Crushing guilt and true forgiveness

The appalling case of Larry Nassar revealed how he used his position as the USA Gymnastics national team doctor and an osteopathic physician at Michigan State University to sexually abuse more than 250 women and girls over a period of 20 years. In January, Nassar pleaded guilty to sexually abusing 7 girls, including US Olympic gymnasts, and was sentenced to 175 years in prison. He had previously been sentenced to 60 years for child pornography offences and last week received an additional sentence of 40-125 years. He will spend the rest of his life in a high security prison. He will never be released.

Former gymnast Rachael Denhollander was 15 years old when Nassar began abusing her. She was the first of Nassar’s victims to make allegations against him. She was also the last of more than 150 survivors to share her impact statement in court. Rachael is now a lawyer and is married with 3 children. Her statement was powerful and deeply moving.

Rachael said, “Throughout this process, I have clung to a quotation by C.S. Lewis, where he says: ‘My argument against God was that the universe seems so cruel and unjust. But how did I get this idea of just and unjust? A man does not call a line crooked unless he first has some idea of straight. What was I comparing the universe to when I called it unjust?'”
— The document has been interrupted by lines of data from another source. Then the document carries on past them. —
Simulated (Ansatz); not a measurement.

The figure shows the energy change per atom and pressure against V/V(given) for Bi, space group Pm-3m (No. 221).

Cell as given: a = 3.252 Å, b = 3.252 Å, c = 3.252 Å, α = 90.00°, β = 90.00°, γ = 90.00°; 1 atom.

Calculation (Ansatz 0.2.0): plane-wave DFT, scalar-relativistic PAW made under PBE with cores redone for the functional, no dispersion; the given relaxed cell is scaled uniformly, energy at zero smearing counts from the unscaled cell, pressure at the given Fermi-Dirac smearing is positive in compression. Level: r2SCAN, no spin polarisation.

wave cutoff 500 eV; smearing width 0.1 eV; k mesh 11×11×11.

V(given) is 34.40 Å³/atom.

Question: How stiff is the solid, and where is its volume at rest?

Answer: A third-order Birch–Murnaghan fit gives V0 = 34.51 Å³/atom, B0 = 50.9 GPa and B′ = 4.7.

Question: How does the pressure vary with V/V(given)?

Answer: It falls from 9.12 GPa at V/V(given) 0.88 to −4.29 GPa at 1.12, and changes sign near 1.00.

“Larry, I can call what you did evil and wicked because it was. And I know it was evil and wicked because the straight line exists. The straight line is not measured based on your perception or anyone else’s perception, and this means I can speak the truth about my abuse without minimisation or mitigation. And I can call it evil because I know what goodness is. And this is why I pity you. Because when a person loses the ability to define good and evil, when they cannot define evil, they can no longer define and enjoy what is truly good.”

“Should you ever reach the point of truly facing what you have done, the guilt will be crushing. And that is what makes the gospel of Christ so sweet. Because it extends grace and hope and mercy where none should be found. And it will be there for you. I pray you experience the soul crushing weight of guilt, so you may someday experience true repentance and true forgiveness from God, which you need far more than forgiveness from me – though I extend that to you as well.”

Living and dying in hope

C S Lewis, who wrote “The Lion, the Witch and the Wardrobe”, had links with North Wales. His great-great-grandfather was born in the village of Caergwrle, near Wrexham. The neighbouring village is called Hope and a local pun, which is still current today, is “Live in Hope and die in Caergwrle.” This saying often comes to mind when I read the obituary columns in national newspapers. The obituaries can be very interesting as they give a brief account of the lives of well-known people. Many have served their country with distinction. Two things which are almost always absent, however, are the cause of death and any reference to their personal faith in God.

Wherever we live, and whatever we do, it is so important that, when the time comes for us to leave this world, we “die in hope!” The early Christians suffered severe persecution. Many of them died as martyrs in the Colosseum in Rome. Men and women, and even children, were thrown to wild beasts as a form of entertainment for wealthy Roman citizens. These Christians died a terrible death, but they died in hope.

The apostle Peter, who himself would later be executed by the Romans, wrote letters to encourage Christians who were experiencing persecution. In his first letter Peter wrote, “Praise be to the God and Father of our Lord Jesus Christ! In his great mercy he has given us new birth into a living hope through the resurrection of Jesus Christ from the dead, and into an inheritance that can never perish, spoil or fade – kept in heaven for you.” Christian hope is unique because it is based on a unique event, the resurrection of Jesus Christ. Jesus died a terrible death but, on the third day, he rose from the dead. His resurrection transformed his disciples. He then sent them out to proclaim the good news of a living hope to people of all nations.

The story of our lives is still being written. For us all our lives are a mixture of achievements and failures. Few of us will have an obituary in a national newspaper! That doesn’t really matter. What does matter is that we die in hope! An old hymn says, “Be near me, Lord, when dying; O show thy cross to me; And, for my succour flying, come Lord to set me free; These eyes, new faith receiving, from thee shall never move; For he who dies believing dies safely through thy love.”